SAVCA has been advocating for changes to Regulation 28 as published in their paper in June last year, in order to support the economic recovery of the country
The current Regulation 28 asset classes and ceilings act as constraints on asset allocation decisions, potentially leaving investors with inefficient portfolios.
This is particularly the case when asset classes with uncorrelated returns and risks, stemming from fundamentally different economic drivers, are grouped under a single threshold. Changes to Regulation 28 could provide pension funds with a higher degree of diversification, which would not only offer positive public benefits by improving the overall financial security of pension fund savers in the long run but also provide much-needed economic stimulus to the South African economy.
SAVCA is, however, disappointed that the Section 12J VCC sunset clause is not being extended past 30 June 2021, essentially withdrawing the incentive in its entirety rather than amending the incentive to ensure National Treasury’s objectives are met.

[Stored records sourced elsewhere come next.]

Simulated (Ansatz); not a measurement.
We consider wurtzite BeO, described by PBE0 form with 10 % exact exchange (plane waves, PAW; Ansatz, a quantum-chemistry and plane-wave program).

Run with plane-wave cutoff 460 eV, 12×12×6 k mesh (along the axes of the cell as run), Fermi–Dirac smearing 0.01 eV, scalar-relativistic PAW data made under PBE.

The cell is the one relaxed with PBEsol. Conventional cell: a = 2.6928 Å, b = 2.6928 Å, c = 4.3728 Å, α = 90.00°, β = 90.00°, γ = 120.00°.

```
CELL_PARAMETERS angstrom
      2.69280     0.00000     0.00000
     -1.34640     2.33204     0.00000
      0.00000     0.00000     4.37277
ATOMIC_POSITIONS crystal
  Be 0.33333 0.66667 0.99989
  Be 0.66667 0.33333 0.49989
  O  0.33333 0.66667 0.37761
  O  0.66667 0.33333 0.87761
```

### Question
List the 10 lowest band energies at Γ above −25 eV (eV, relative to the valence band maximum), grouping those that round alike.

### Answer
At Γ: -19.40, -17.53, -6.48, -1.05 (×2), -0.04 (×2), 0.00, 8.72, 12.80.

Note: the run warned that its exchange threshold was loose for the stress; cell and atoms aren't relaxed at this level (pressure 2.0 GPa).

The Section 12J incentive has been very successful in raising funding from private individuals and corporates to invest into businesses meeting the Section 12J investment criteria as set out in the Income Tax Act.
This capital takes time to invest into qualifying companies and demonstrate the full benefits in terms of job creation and repayment of taxes to the fiscus. Following the incentive review, National Treasury missed the opportunity to refine the provisions in the Act to be narrower in scope and more targeted to high-risk investments, which aligns with their initial intention and where the funding shortfall for SMEs is the highest. We also note that there were no alternative measures announced to support investment into SMEs in partnership with the private sector.
Investor sentiment and the impact on the SME funding ecosystem due to change in policy is likely to have lasting ramifications should National Treasury reenvisage investment into this segment of the market at a later date.
South African technology entrepreneurs are already encouraged to set up their businesses in more startup-friendly investment jurisdictions to raise capital and advance market access. Throttling the South African venture capital asset class in the short-term may have the unintended consequence of missing out on future economic benefit when these high-growth businesses look to other ecosystems that embrace investors and start-ups alike.
SAVCA welcomes continued engagements with National Treasury on the announcements made, as their objectives of job creation and economic growth for South Africa are aligned.